[eadan]

How well does QUIC perform over networks with relatively high packet loss? It seems like Aspera (https://www.ibm.com/products/aspera) is the industry standard for high performance WAN transfers, but it's a proprietary protocol. I'm wondering if QUIC performs better than HTTP1/2 in this respect?

[bawolff]

That is the use case its targeting (relative to http/2)

[fulafel]

The drafts don't seem to mention that this use case would be at the forefront or better than with HTTP/2, got any pointers?

Generally high loss is not well tolerated by internet protocols, so high loss networking technologies tend to handle forward error correction and retransmissions in protocol layers below IP.

[atesti]

How does Aspera work?

How is it possible to be 1000x faster? Is it?

TCP works by slowing the data rate when data loss happens. On purpose, to be fair!

I think it's not that hard to write a program/protocl that blasts out a big file over UDP and just sends all the parts as packets, then waits for the receiver to assemble a big list of missing packets, send them back and have the sender blast out everything again at a high rate.

But this would be at the expense of all the other TCP connections.

Wasn't QUIC changed to be so called "TCP friendly", that means that it has the same back off behaviour as TCP so that if you are in a crowded hot spot every tcp stream has a fair chance?

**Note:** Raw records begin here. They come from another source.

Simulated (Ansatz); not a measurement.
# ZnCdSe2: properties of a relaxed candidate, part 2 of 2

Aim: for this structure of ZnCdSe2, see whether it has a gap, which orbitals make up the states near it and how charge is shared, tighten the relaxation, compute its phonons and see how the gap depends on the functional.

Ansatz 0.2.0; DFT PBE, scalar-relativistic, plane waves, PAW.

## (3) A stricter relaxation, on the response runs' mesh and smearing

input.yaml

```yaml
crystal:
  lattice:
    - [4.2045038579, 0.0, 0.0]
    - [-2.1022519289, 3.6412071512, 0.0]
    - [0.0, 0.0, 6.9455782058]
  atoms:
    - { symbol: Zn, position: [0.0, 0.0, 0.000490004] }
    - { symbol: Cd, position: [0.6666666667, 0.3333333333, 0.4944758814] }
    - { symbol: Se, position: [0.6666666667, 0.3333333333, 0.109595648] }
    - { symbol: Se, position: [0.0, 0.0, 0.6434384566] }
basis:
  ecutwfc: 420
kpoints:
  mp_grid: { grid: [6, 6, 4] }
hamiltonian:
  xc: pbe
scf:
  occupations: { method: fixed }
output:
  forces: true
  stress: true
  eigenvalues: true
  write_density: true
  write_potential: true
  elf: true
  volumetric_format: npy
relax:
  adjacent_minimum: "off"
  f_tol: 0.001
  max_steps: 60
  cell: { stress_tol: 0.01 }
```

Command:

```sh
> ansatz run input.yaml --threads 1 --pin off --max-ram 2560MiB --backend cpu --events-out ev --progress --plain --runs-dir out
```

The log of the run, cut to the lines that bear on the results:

(On the other site, google and some other companies have a huge initial TCP window size and try (or tried?) to send e.g. the whole google homepage with like 8 1500 byte packets at once, also trying to get a better ux than other, again on the expense of other TCP streams)

Looks like using Aspera is unfair and only works if a few people do it.

[eadan]

My understanding is that the protocol underlying Aspera (FASP) uses UDP for the main data transfer and a TCP connection for coordination. By using UDP for data transfer it's not restricted to the ACK ranges imposed by TCP which can hinder throughput on networks with relatively high packet loss. Its throughput is not necessarily achieved by being a "bad citizen" but by having full control over how and when it communicates lost packets.

Since QUIC is also over UDP, perhaps we now have more flexibility on ACK windows etc.

Btw. there are open protocols like Tsunami UDP (https://en.wikipedia.org/wiki/Tsunami_UDP_Protocol) that try to fill the same niche

[the8472]

My understanding is that window scaling and SACKs enable TCP to detect losses within large segments too. The only limitation is that most congestion controllers throttle back when detecting packet loss. Newer latency-based controllers don't suffer from that problem.

[eadan]

This is interesting. I haven't seen much in regard to comparing TCP+BBR to FASP other than a masters thesis which suggests FASP outperforms on transferring large files over long distances (which is exactly its intended purpose). But, I wonder if splitting a file over multiple QUIC connections and re-assembling at the other side would come closer to the performance of FASP? Could be a fun experiment, I might try it!

[the8472]

An optimal CC should have high utilization with a single stream¹ and behave fairly to other connections on the network. Measuring multiple streams misses the point of the exercise.

> other than a masters thesis which suggests FASP outperforms on transferring large files over long distances

I found that one too. I would take it with a grain of salt since it uses scp for data transfer (which has its own flow control and may be the limiting factor here) and doesn't list the values of some important tcp settings, e.g. tcp_wmem, which can be essential for transoceanic connections.

¹ ignoring the case where a single CPU core can't move bytes fast enough to saturate a link.

[the8472]

They are probably comparing their product to classic TCP congestion controllers running on long fat pipes with high packet loss. If you swap in BBR that advantage will probably shrink or vanish.